[Haskell-cafe] Re: 0/0 > 1 == False

Jonathan Cast jonathanccast at fastmail.fm
Sat Jan 19 19:05:57 EST 2008


On 19 Jan 2008, at 2:52 AM, Kalman Noel wrote:

> Jonathan Cast wrote:
>> On 12 Jan 2008, at 3:23 AM, Kalman Noel wrote:
>>>    (2) lim a_n  = ∞
> [...]
>>>    (2) means that the sequence does not converge,
>>
>> To a value in R.  Again, inf is a perfectly well defined extended
>> real number, and behaves like any other element of R u {-inf, inf}.
>> (Although that structure isn't quite a field --- 0 * inf isn't
>> defined, nor is inf - inf).
>
> Out of curiosity, is there some typical application domain for  
> extended real
> numbers?

In calculus and elementary analysis, the notion of limits at/to  
infinity, improper Riemann integrals, etc., are introduced by a  
succession of `special notations'.  Taking the extended real numbers  
as the underlying space permits these notations to be defined more  
compositionally, because ∞ is now an ordinary mathematical object.

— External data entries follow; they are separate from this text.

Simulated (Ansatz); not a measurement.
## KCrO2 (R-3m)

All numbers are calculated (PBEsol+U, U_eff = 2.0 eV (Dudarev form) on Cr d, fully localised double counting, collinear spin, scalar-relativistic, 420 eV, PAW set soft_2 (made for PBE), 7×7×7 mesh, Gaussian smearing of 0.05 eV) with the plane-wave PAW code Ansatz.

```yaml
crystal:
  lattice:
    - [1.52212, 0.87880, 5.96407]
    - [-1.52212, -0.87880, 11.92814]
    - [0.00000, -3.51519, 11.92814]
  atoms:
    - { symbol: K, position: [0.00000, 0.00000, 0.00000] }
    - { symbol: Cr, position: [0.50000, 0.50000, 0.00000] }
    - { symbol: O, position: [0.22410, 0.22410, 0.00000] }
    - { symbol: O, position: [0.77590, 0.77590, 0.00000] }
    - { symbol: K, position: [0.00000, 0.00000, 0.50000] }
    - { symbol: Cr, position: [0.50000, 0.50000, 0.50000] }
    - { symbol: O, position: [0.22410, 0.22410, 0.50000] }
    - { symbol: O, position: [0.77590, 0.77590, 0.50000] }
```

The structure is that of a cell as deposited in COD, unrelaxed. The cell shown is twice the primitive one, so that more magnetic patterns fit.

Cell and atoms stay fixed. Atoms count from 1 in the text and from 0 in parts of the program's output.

For example, if f is a nonnegative measurable function, ∫f on a  
measurable set is /always/ defined (as an extended real number) and  
the special case of an `integrable' function is simply one where the  
integral (which is an actual mathematical value) is an element of R.   
So, when we say ∫f ∈ R, that notation is compositional --- that's  
real set membership there.  Similarly, ∫_{-∞}^∞ f is defined (as  
a Lebesgue integral) the same way any other integral is, because the  
interval [-∞, ∞] is a perfectly good mathematical object.